This is a timeline from The Associated Press of the latest on United States and Israel:
Israel’s leader has thanked President Donald Trump for “boldly” recognizing Israel’s control over the Golan Heights.
Israel captured the Golan, a strategic plateau overlooking northern Israel, from Syria in the 1967 Mideast war and annexed the area in 1981.
The international community considers the Golan to be occupied territory, and Syria has demanded its return as a condition for any future peace agreement.
After an eight-year civil war, peace talks with Israel are unlikely anytime soon. Throughout the war, Israel has carried out scores of airstrikes in Syria to prevent Iran from establishing a permanent military presence there.
Israeli Prime Minister Benjamin Netanyahu tweeted: “At a time when Iran seeks to use Syria as a platform to destroy Israel, President Trump boldly recognizes Israeli sovereignty over the Golan Heights.”
He added: “Thank you President Trump!”
President Trump says that it’s time to recognize Israel’s sovereignty over the Golan Heights.
In a tweet Thursday, Trump said that after 52 years, it’s important for the United States to fully recognize Israel’s control over what he says is an area of “critical strategic and security importance to Israel” and stability in the region.
Trump’s tweet came as Secretary of State Mike Pompeo was in Jerusalem. Reporters asked Pompeo about the issue, but he declined to answer.

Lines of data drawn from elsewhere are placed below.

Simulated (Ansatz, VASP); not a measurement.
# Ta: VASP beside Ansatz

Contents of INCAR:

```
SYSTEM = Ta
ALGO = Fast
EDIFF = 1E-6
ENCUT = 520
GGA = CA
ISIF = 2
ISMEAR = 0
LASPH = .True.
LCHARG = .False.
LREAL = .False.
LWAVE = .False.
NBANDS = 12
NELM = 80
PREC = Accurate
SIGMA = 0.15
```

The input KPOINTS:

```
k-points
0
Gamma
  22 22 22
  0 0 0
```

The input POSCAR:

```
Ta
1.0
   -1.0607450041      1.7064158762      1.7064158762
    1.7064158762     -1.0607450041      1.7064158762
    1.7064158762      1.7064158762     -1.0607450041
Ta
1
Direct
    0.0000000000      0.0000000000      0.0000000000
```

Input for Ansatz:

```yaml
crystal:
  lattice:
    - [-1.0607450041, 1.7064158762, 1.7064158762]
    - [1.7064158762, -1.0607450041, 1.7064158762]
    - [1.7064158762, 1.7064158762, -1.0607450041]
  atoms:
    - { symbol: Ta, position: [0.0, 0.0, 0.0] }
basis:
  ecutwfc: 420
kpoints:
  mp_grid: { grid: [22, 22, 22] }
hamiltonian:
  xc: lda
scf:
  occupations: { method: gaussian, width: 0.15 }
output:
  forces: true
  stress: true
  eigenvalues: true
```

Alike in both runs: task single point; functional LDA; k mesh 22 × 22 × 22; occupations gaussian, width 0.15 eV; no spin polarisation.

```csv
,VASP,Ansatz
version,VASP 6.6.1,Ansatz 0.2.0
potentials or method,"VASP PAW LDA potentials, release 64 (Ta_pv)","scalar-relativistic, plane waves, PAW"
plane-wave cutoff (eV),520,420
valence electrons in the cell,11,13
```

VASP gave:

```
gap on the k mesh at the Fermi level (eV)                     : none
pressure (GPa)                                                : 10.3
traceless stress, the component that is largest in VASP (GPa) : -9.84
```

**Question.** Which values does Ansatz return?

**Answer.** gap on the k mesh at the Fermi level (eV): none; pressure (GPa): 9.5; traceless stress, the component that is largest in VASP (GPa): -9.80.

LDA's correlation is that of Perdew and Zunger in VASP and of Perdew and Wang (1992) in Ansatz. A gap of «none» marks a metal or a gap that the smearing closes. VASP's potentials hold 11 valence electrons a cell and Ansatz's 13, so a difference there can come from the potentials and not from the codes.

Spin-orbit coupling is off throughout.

The Israeli prime minister has accused Iran of attempting to set up a terrorist network to target Israel from the Golan Heights, which Israel captured from Syria in 1967. He has used the incident to repeat his goal of international recognition for Israel’s claim on the area.
U.S. Secretary of State Mike Pompeo, the highest-level American official to tour the holy site with Prime Minister Netanyahu, is to make an unprecedented visit to the Western Wall with Israel’s leader.
Pompeo says he thinks it’s important and symbolic to visit the wall with the Israeli leader Thursday as a show of U.S. support for Israel.
Senior U.S. officials, including President Trump and numerous predecessors, have visited the wall in the past but never with an Israeli leader.
Since Israel captured east Jerusalem and the Old City in 1967, U.S. officials have avoided appearances at the Western Wall with Israeli leaders to avoid the appearance of recognizing Israel’s control over the city’s sensitive holy sites. But that policy has been upended by the Trump administration.